We wrote about this a while ago, but the issue continues to be unresolved.
U.S. businesses that rely heavily on seasonal immigrant workers are grappling with a crippling labor shortage as summer nears. The reason: increased restrictions on H-2B visas, issued for nonagricultural seasonal workers.
The ski industry was the first to feel the impact of the shortage of seasonal workers. Now landscapers, hotels and restaurants are among those being hit hardest.
Anna Spalings, who along with her husband manages two Best Western Inns near Yellowstone National Park in Montana, usually hires more than a dozen housekeepers every summer under the H-2B program. This year, she wasn’t able to hire any workers under the program. “Summer is the only time we make money, and if we aren’t able to get all the rooms clean, we can’t check people into them,” she said.
The U.S. issues 66,000 H-2B visas a year, half for the fall and winter and half for the spring and summer. But in the past few years, Congress exempted from the cap foreign workers returning to the U.S. to do seasonal work. This year, efforts to extend the “returning-worker” exemption, which expired Sept. 30, got tangled up in a broader battle over immigration reform, and both sides say there’s little hope this year for congressional action. Meanwhile, the cap for summer visas was reached in January.
One solution (similar to what I blabbed about earlier) is to radically restructure the economic landscape in America, cut compensation of CEOs and instead pay hourly wage workers a much higher salary. Odds are slim, shall we say?
The concerns are overstated, some say. “I find it beyond belief that there’s any place in the country where you can’t find landscape laborers if you pay them a decent wage,” said Ross Eisenbrey, vice president of the left-leaning Economic Policy Institute, a think tank in Washington.
Mr. Eisenbrey argues that the shortage of immigrant workers will force businesses to hire American workers — a good thing, considering the weakening labor market and high teenage unemployment.
But many employers say they can’t find Americans to do the work. In fact, employers must attest to that to be eligible for the H-2B program.

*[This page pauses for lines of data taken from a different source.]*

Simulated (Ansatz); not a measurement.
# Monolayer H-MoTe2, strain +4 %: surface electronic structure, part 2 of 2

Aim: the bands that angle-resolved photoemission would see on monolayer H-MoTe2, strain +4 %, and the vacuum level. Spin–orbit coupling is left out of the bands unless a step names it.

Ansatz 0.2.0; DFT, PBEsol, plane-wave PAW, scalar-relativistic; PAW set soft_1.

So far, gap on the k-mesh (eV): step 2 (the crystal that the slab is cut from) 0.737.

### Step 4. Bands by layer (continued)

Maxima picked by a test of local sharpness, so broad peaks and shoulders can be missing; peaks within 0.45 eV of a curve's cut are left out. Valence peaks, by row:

Every year, Jennifer Fraser, 34 years old, and her husband spend the summer traveling from fair to fair in California, selling barbecue, teriyaki and corn dogs from their concession stands. She says American workers are rarely interested. “This is a hard job,” she said, with long days and constant travel.
She and her husband usually hire about nine H-2B workers every summer. But this year, most of their previous employees can’t get visas, so the couple is scaling back on the number of food stands they’re operating.
Employers who do manage to fill entry-level positions, with American teenagers, for instance, are often unhappy with having to treat children of privilege with respect and decency, preferring the old ways of treating employees like immigrants. Or something.
Still, most of the jobs involve low-skilled work in landscaping, forestry and housekeeping. Dede Gotthelf, who owns and manages the Southampton Inn and OSO restaurant on Long Island, says she usually uses the H-2B program to double her work force to 80 over the summer. This year, she has had to look elsewhere for workers to fill positions.
“We reached out right away to American college students,” she said. Her daughter, who will start college in the fall, and her daughter’s friends will help replace the workers from Ireland and Croatia that can’t get visas this year. She says the arrangement isn’t ideal: College students usually aren’t available for the entire April-October season, and their work ethic sometimes isn’t as good as that of foreign workers. Plus, some have “an arrogance and independence” that may not be good for business, she added.